Montague and Capulet. Coke and Pepsi. Sony and Nintendo. Apple and Samsung. Whether you are a fan of Shakespeare, cola, computer games or gadgets, history is littered with two rivals battling it out for supremacy and bragging rights. When it comes to electronics, the battle between the two big dogs in smartphones has raged for years. Like a humble and workman-like Lionel Messi to a flashy, self-promoting Cristano Ronaldo, Samsung has been happy to climb to the top of the smartphone market without generating Apple-like levels of hype.
While Apple has historically had the ability to build considerable buzz with each new phone announcement, Samsung has consistently hovered along, developing new products to move with the market and suit the needs of consumers.
The latest in the long line of these advances – as reported by Techly in March – are the Samsung Galaxy S6 and Galaxy S6 Edge.
As we said then, cutting edge just got cutting-er. While we reported that the device quickly established itself as a market leader, we also noted that it was a change of sorts for Samsung. The device aimed to establish Samsung as a style leader, with the sleek smooth glass-and-matte-metal body design a refreshing change from the phone’s “previously cheap look and feel”.
But, as my mother, teacher and bathroom mirror tell me, it is what’s on the inside that counts.
The Galaxy S6 and S6 Edge have plenty of power to go with the sleek design, allowing users the best smartphone tool yet to capture special moments, whatever they may be.
The S6 edge, in particular, Techly rate as probably the best phone to watch and record stuff with – and that is where Evergig comes in.
Techly wrote about Evergig back in November 2014, giving you the low down on a new phenomenon in live music – fan-shot footage, synced with the interwebs and turned into a film clip.
In short, with hundreds and thousands of concert goers filming the concert on their smartphones, it created the potential for the huge amount of footage to be edited into one clip which took the best angles from a myriad of possibilities.

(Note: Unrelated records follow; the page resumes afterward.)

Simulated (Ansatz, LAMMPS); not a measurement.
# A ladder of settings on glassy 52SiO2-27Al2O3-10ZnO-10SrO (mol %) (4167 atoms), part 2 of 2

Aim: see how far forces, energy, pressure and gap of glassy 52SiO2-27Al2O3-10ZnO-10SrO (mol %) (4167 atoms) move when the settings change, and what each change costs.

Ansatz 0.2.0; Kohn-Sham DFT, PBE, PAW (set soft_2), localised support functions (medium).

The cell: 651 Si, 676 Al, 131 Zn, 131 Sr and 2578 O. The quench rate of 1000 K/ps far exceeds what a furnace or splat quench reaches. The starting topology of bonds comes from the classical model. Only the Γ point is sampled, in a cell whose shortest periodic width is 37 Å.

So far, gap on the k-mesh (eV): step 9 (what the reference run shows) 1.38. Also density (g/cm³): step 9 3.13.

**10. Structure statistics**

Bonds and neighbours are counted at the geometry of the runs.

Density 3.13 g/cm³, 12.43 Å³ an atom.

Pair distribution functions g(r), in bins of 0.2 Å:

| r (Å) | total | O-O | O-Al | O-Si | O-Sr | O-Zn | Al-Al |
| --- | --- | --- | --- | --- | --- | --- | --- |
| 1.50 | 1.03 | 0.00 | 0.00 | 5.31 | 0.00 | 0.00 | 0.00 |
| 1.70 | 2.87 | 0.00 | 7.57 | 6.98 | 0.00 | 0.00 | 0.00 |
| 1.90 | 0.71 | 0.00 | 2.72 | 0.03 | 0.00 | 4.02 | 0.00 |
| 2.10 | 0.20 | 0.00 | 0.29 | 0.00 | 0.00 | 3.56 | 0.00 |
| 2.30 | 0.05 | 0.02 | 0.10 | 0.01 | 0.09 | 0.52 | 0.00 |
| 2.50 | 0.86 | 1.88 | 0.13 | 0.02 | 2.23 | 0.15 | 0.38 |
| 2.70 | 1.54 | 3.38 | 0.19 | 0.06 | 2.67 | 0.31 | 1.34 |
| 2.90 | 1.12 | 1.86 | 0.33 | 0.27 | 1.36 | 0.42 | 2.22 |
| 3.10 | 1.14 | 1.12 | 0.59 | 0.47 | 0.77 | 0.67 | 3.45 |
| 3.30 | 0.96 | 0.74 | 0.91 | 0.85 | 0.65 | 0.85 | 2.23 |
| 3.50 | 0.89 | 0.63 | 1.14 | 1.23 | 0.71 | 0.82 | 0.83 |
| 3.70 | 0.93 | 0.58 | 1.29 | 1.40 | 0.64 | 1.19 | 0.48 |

With others coming to the party too, like FanFootage.com, it has created new potential for enjoying and re-enjoying concerts – whether you were there or not. It is also a far cheaper way to enjoy your favourite band, and do so from the comfort of wherever.
By staying home and avoiding moshpits, there is now no need to get hot and sweaty at concerts again (unless watching your fave band gets you hot and sweaty, in which case you should probably stay home anyway).
The issue with fan-shot footage has always been quality – we all have that friend who wants us to relive his shaky, 120-minute Nickelback on his smartphone which looks terrible and sounds worse.
However, with advances in smartphone technology, fan shot footage can be good – so good in fact that it no longer looks fan shot. The Galaxy S6 and S6 Edge provide you with film clip quality technics – that you can carry in your pocket.
And while not looking too shabby either.
A quick look at the Evergig website shows a who’s who of bands, with plenty to offer from each. There are 1,185,270 concert videos on the site – and counting.
There is also a running update list of who is doing the best adding and editing at any time, meaning you can connect with a community of amateur camera operators and directors – who suddenly aren’t looking so amateur.
Finally, it is a long time since mobile phones have been mobile phones. They are now cameras, computers, credit cards, cd collections and form the basis for a myriad of social connections. Evergig shows just another angle to this.